Behind the Scenes: Shannon MacLeod
Embrace the Lace by Shannon MacLeod
My goal is always to tell an entertaining, fun story that hasn’t been done before. I get daily emails with the new romance releases, read the blurbs and try to avoid plotlines that are overdone (you know the ones). In time travel romance, the heroine always is in a massive struggle to get back to her own time but torn between home and new love. Two of my favorite words are “what if”. In the case of Embrace The Lace, it was what if the heroine didn’t want to leave? What if she really liked where she was and didn’t mind staying? I adore Van – smart, fiercely independent, and being a woman in a male dominated field, has both wicked wit and a sailor’s mouth. She’s completely at odds with 17th century Scotland, where woman are still to an extent considered property. So there’s a fish out of water element, and to counter that, I needed a strong male lead with just a hint of Darrin Stephens-ness. Andrew was that result, strong sense of duty but young enough at heart that he is absolutely charmed (and often befuddled) by Van’s zest for life.
One of the critiques I’ve received for Embrace the Lace is my confusing the medieval/renaissance periods. Each time the period was mentioned, it was in Van’s dialogue. I figured Van (as an Engineering student) likely wouldn’t have the nuances of historical reference, so mistakes would be inevitable. I promise I do know the difference 🙂
I used to write late at night because I thought it terribly romantic (cue dark and stormy thunderstorm app), tortured artiste and all that rubbish. I have since found that I get much more done in the mornings. I almost always write in my home office, surrounded by windows so I can watch the birds and squirrels while I’m thinking. No TV, phone turned off and instrumental music only so I won’t be tempted to sing along. I AM the poster child for “easily distractable”. Writer’s block is absolutely a thing. Whenever I hit a wall, I’d go reorganize something (writers have the cleanest closets). I think about the current dilemma, try to imagine the most ridiculous resolution possible then land somewhere in between. “What could possibly go wrong? Ok, let’s go with that.”
I plot, outline, do worksheets on character building, and start typing. Then somewhere around 20,000 words the characters say, “You go sit down, we got this”, often deviating from what I’ve so painstakingly laid out. In many cases, I’m just trying to keep up. I find new character traits as I go and always end up backtracking to weave those in.
Call it a character flaw (or more accurately OCD/ADHD), but I live for research. I keep a dictionary open to search word origins, so that a 16th-century Scot doesn’t use a word unknown before the 20th century. Or as in the case of my work in progress, a 9th-century Irish slave doesn’t grasp the skirt of her cotton gown, cotton not being introduced in Ireland until 1750.

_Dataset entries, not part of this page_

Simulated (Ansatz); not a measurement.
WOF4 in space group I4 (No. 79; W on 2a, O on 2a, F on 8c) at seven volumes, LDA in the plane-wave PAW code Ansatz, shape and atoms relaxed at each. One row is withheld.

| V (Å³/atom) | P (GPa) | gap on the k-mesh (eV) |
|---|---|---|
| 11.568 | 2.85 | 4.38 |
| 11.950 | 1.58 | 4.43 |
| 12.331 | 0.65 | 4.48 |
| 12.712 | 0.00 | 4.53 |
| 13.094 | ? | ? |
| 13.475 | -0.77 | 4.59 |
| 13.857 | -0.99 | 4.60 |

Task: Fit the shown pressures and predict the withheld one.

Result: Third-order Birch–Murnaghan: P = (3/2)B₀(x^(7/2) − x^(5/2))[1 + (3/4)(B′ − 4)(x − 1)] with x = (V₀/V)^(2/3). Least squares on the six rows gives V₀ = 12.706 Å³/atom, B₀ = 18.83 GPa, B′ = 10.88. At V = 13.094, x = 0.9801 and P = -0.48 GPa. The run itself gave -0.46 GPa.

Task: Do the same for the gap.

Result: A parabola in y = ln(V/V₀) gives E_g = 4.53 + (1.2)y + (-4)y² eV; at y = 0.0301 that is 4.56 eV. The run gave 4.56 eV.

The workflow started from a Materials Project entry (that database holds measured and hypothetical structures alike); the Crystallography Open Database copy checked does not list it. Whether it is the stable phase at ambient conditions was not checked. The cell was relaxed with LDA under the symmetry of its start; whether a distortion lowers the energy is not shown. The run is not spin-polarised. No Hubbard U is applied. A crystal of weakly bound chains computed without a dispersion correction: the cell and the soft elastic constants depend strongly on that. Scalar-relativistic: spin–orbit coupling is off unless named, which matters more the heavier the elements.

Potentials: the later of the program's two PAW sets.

With prior novels, I received requests from readers asking for a pronunciation guide for the Gaelic words/phrases. I included that in the back of Embrace the Lace, along with a glossary of some of the more interesting things I learned along the way. Although I do speak some Scots, I have a native speaker who checks my grammar and spelling, often with hilarious results. “What the actual *** are ye trying to say, lass?” is common feedback.
Setting and Worldbuilding
I use Google Maps and travel websites to scout locations, landmarks, and landscapes. For castles and grounds, I draw floorplans so that I can keep everything straight when I describe, for example, Van’s flight from the castle kitchen to her chambers. I also keep a desktop folder called Faces and Places filled with interesting or unusual photos I’ve saved from websites. They are an invaluable resource later when I’m at a loss for description. I use a ton of historical sites, reenactment societies, period merchandise shops, and YouTube videos for clothing, weaponry, and customs.
The most important takeaway from Embrace The Lace is never, ever forget how to play. In real life, we all get bogged down in the daily grind but we can’t let it define us. We must take time for ourselves and just have fun, however we define it. Andrew was so mired in his responsibilities that he lost sight of just living. It took Van, the most unconventional lass that ever drew breath, to snap him out of it.
Embrace the Lace
Widowed Andrew MacIver has problems and responsibilities aplenty. At twenty and five, he is already chieftain of his large clan. His castle is in a state of disrepair, his cook is clueless and to make matters worse, his uncle appears dead set on taking his job. He doesn’t have time to admit he is lonely, but he does need to remarry – and quickly, for the clan expects their laird to have a wife and heirs. He needs the perfect noble lady, decorous, competent, and obedient. The upcoming clan gathering seems the perfect opportunity to renew allegiances, find a suitable bride and get married, in that order. Well…that was the plan, anyway. But then the fae got involved.
Loveable geek Paisley Evangeline Darling – Van to her friends – wants one last adventure before going off to complete her master’s degree in mechanical engineering like her hero Tony Stark. On the very first night at the SCA renaissance festival, she is snatched kicking and screaming back to 17th century Scotland, nearly drowning in the process. Andrew, her handsome rescuer, is stressed out and intent on helping her find her way home, but she is having way too much fun to leave. Who better than a smart, free spirited and independent 21st century lass to bring a little love and laughter back into the exasperated laird’s dull life? After all, what could possibly go wrong?
Caution: Contains meddlesome faeries, questionable inventions, culinary miracles, one ferocious dragon, a heroine with zero regard for convention, and a reluctant hero with his hands full.